A New Scheme for High-Intensity Laser-Driven Electron Acceleration in a Plasma 2

TL;DR

This paper introduces a novel method for laser-driven electron acceleration in plasma using stimulated forward-scattering, achieving prolonged acceleration phases and emphasizing the importance of electron relativity.

Contribution

It presents a new scheme leveraging stimulated forward-scattering to extend acceleration duration and optimize plasma wave amplification for relativistic electrons.

Findings

Maximum plasma wave amplification determined by acceleration time and electric field.

Relativity of injected electrons is crucial for longest acceleration phases.

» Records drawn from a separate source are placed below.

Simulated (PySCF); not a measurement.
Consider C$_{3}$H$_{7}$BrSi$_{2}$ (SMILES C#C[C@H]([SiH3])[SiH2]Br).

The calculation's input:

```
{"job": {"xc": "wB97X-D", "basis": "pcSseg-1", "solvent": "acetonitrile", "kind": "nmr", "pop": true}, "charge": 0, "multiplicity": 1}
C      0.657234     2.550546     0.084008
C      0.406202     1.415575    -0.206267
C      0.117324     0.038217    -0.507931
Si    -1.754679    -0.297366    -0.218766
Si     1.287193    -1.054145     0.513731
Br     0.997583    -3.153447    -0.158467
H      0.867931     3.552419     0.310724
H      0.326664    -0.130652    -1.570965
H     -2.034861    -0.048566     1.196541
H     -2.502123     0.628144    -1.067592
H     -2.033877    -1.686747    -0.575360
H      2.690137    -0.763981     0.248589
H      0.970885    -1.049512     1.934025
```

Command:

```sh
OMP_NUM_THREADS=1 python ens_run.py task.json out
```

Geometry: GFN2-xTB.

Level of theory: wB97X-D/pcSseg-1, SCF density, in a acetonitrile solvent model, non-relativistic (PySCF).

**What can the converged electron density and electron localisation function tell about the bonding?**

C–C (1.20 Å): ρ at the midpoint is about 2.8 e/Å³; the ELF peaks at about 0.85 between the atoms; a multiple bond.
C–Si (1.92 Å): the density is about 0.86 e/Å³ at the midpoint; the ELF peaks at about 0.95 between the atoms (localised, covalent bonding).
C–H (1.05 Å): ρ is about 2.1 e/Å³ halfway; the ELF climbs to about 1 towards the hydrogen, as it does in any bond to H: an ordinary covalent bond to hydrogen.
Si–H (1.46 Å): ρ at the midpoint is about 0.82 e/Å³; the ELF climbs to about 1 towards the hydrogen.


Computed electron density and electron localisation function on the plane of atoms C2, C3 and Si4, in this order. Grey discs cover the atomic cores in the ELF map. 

Qualitative estimates of electron acceleration parameters in the proposed scheme.

Abstract

We propose a new approach to high-intensity relativistic laser-driven electron acceleration in a plasma. Here, we demonstrate that a plasma wave generated by a stimulated forward-scattering of an incident laser pulse can be in the longest acceleration phase with injected relativistic beam electrons. This is why the plasma wave has the maximum amplification coefficient which is determined by the acceleration time and the breakdown (overturn) electric field in which the acceleration of the injected beam electrons occurs. We must note that for the longest acceleration phase the relativity of the injected beam electrons plays a crucial role in our scheme. We estimate qualitatively the acceleration parameters of relativistic electrons in the field of a plasma wave generated at the stimulated forward-scattering of a high-intensity laser pulse in a plasma.